I need to update about 6M rows in a table that has about 21M rows, and that is taking about 1 hour.
This is part of a data migration and I have full control over the database. Nobody else is using it, and I can stress it as much as I wish, I want to optimize for execution time.
The database is MySQL 5.7 in RDS, multicore machines.
The query is quite simple:
UPDATE invoice
INNER JOIN first_deliveries
ON invoice.job_id = first_deliveries.job_id
SET
invoiceable_id = first_deliveries.id,
invoiceable_type = 'Pooling::Delivery';
EXPLAIN is
mysql> explain update invoice inner join first_deliveries on invoice.job_id = first_deliveries.job_id set invoiceable_id = first_deliveries.id, invoiceable_type = 'Pooling::Delivery';
+----+-------------+------------------+------------+-------+----------------------------------+----------------------------------+---------+--------------------------------+---------+----------+-------------+
| id | select_type | table | partitions | type | possible_keys | key | key_len | ref | rows | filtered | Extra |
+----+-------------+------------------+------------+-------+----------------------------------+----------------------------------+---------+--------------------------------+---------+----------+-------------+
| 1 | SIMPLE | first_deliveries | NULL | index | idx_first_deliveries_job_id | idx_first_deliveries_job_id | 4 | NULL | 3363988 | 100.00 | Using index |
| 1 | UPDATE | invoice | NULL | ref | index_invoice_on_job_id_and_type | index_invoice_on_job_id_and_type | 5 | stuart.first_deliveries.job_id | 1 | 100.00 | NULL |
+----+-------------+------------------+------------+-------+----------------------------------+----------------------------------+---------+--------------------------------+---------+----------+-------------+
2 rows in set (0.06 sec)
and the table definitions are:
CREATE TABLE `first_deliveries` (
`id` int(11) NOT NULL,
`job_id` int(11) NOT NULL,
`origin_place_id` int(11) DEFAULT NULL,
`original_eta_to_origin` datetime DEFAULT NULL,
`eta_to_origin` datetime DEFAULT NULL,
PRIMARY KEY (`id`),
KEY `idx_first_deliveries_origin_place_id` (`origin_place_id`),
KEY `idx_first_deliveries_job_id` (`job_id`)
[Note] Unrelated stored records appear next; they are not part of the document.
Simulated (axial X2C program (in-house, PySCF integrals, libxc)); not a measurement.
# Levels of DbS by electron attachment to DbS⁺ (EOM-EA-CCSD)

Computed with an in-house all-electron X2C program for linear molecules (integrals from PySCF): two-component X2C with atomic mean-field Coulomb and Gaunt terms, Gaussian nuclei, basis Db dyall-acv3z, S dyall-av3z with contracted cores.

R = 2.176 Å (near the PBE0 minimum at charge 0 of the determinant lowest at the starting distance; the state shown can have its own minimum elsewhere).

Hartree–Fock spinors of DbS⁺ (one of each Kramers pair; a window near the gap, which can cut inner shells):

) ENGINE=InnoDB DEFAULT CHARSET=utf8mb4 COLLATE=utf8mb4_unicode_ci
and
CREATE TABLE `invoice` (
`id` int(11) NOT NULL AUTO_INCREMENT,
`base_amount_cents` int(11) NOT NULL,
`job_id` int(11) DEFAULT NULL,
`invoiceable_id` int(11) DEFAULT NULL,
`invoiceable_type` varchar(191) COLLATE utf8mb4_unicode_ci DEFAULT NULL,
-- ... 60 other columns
PRIMARY KEY (`id`),
KEY `index_invoice_on_job_id_and_type` (`job_id`,`type`),
KEY `index_invoice_on_invoiceable_type_and_invoiceable_id` (`invoiceable_type`,`invoiceable_id`),
KEY `index_invoice_on_type_and_invoiceable_type_and_invoiceable_id` (`type`,`invoiceable_type`,`invoiceable_id`),
-- ... a bunch of other indexes for other columns
) ENGINE=InnoDB AUTO_INCREMENT=... DEFAULT CHARSET=utf8mb4 COLLATE=utf8mb4_unicode_ci
I would expect one single SQL statement to be the most efficient approach because that is the most concise way to tell the server what I want to do, and I expect the server to do it in the most performant way possible. But maybe it needs to take compromises and I could help speeding it up somehow?
I tried to partition IDs in 10 disjoint sets and issue 10 disjoint UPDATEs in 10 threads, but got lock timeouts. Why did I get lock issues for disjoint row sets?
Any other technique?